The AutoConnectRetry option will retry when opening a connection to the server, but doesn't guarantee you won't get a read exception. You still need to handle exceptions in your application and retry if appropriate.
Blurb from the docs:
If true, the driver will keep trying to connect to the same server in case that the socket cannot be established. There is maximum amount of time to keep retrying, which is 15s by default. This can be useful to avoid some exceptions being thrown when a server is down temporarily by blocking the operations. It also can be useful to smooth the transition to a new master (so that a new master is elected within the retry time). Note that when using this flag: - for a replica set, the driver will trying to connect to the old master for that time, instead of failing over to the new one right away - this does not prevent exception from being thrown in read/write operations on the socket, which must be handled by the application. Even if this flag is false, the driver already has mechanisms to automatically recreate broken connections and retry the read operations. Default is false.
Related
We have mongodb with mgo driver for golang. There are two app servers connecting to mongodb running besides apps (golang binaries). Mongodb runs as a replica set and each server connects two primary or secondary depending on replica's current state.

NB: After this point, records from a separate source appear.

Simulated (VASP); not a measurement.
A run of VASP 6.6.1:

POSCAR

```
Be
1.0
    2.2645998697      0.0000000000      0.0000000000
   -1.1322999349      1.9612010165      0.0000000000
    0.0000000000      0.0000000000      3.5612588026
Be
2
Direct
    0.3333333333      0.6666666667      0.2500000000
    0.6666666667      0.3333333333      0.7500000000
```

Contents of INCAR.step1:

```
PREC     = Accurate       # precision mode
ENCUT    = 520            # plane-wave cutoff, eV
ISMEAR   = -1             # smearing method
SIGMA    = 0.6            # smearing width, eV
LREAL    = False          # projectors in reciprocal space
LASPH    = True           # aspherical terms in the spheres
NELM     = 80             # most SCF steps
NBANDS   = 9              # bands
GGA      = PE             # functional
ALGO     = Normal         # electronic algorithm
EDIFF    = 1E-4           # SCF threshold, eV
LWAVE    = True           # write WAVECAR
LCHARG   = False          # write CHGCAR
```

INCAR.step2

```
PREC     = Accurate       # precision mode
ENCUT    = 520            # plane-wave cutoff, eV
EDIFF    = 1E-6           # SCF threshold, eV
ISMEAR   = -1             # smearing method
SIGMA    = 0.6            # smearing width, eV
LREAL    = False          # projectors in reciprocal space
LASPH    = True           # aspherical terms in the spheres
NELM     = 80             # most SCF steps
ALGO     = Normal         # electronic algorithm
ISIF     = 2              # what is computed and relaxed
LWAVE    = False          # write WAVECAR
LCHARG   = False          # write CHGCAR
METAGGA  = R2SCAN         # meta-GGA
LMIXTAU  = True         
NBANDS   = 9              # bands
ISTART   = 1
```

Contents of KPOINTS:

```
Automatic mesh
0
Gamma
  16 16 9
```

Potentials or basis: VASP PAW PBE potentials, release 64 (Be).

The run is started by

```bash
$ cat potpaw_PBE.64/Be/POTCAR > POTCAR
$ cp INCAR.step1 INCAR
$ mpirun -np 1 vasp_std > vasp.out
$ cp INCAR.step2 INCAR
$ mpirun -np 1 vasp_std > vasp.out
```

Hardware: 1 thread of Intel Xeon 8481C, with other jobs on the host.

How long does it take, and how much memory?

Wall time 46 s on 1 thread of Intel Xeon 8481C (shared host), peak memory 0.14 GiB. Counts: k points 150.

We have experienced the SocketException handling request, closing client connection: 9001 socket exception on one of the mongo servers( which resulted in the connection to mongodb from our apps to die. After that, replica set continued to be functional but our second server (on which the error didn't happen) the connection died as well.
In the golang logs it was manifested as:
read tcp 10.10.0.5:37698-\u003e10.10.0.7:27017: i/o timeout
Why did this happen? How can this be prevented?
As I understand, mgo connects to the whole replica by the url (it detects whole topology by the single instance's url) but why did dy·ing of the connection on one of the servers killed it on second one?
Edit:
Full package path that is used "gopkg.in/mgo.v2"
Unfortunately can't share mongo files here. But besides the socketexecption mongo logs don't contain anything useful. There is indication of some degree of lock contention where lock acquired time is quite high some times but nothing beyond that
MongoDB does some heavy indexing some times but the wasn't any unusual spikes recently so it's nothing beyond normal
First, the mgo driver you are using: gopkg.in/mgo.v2 developed by Gustavo Niemeyer (hosted at https://github.com/go-mgo/mgo) is not maintained anymore.
Instead use the community supported fork github.com/globalsign/mgo. This one continues to get patched and evolve.
Its changelog includes: "Improved connection handling" which seems to be directly relating to your issue.
Its details can be read here https://github.com/globalsign/mgo/pull/5 which points to the original pull request https://github.com/go-mgo/mgo/pull/437:
If mongoServer fail to dial server, it will close all sockets that are alive, whether they're currently use or not.
There are two cons:
Inflight requests will be interrupt rudely.
All sockets closed at the same time, and likely to dial server at the same time. Any occasional fail in the massive dial requests (high concurrency scenario) will make all sockets closed again, and repeat...(It happened in our production environment)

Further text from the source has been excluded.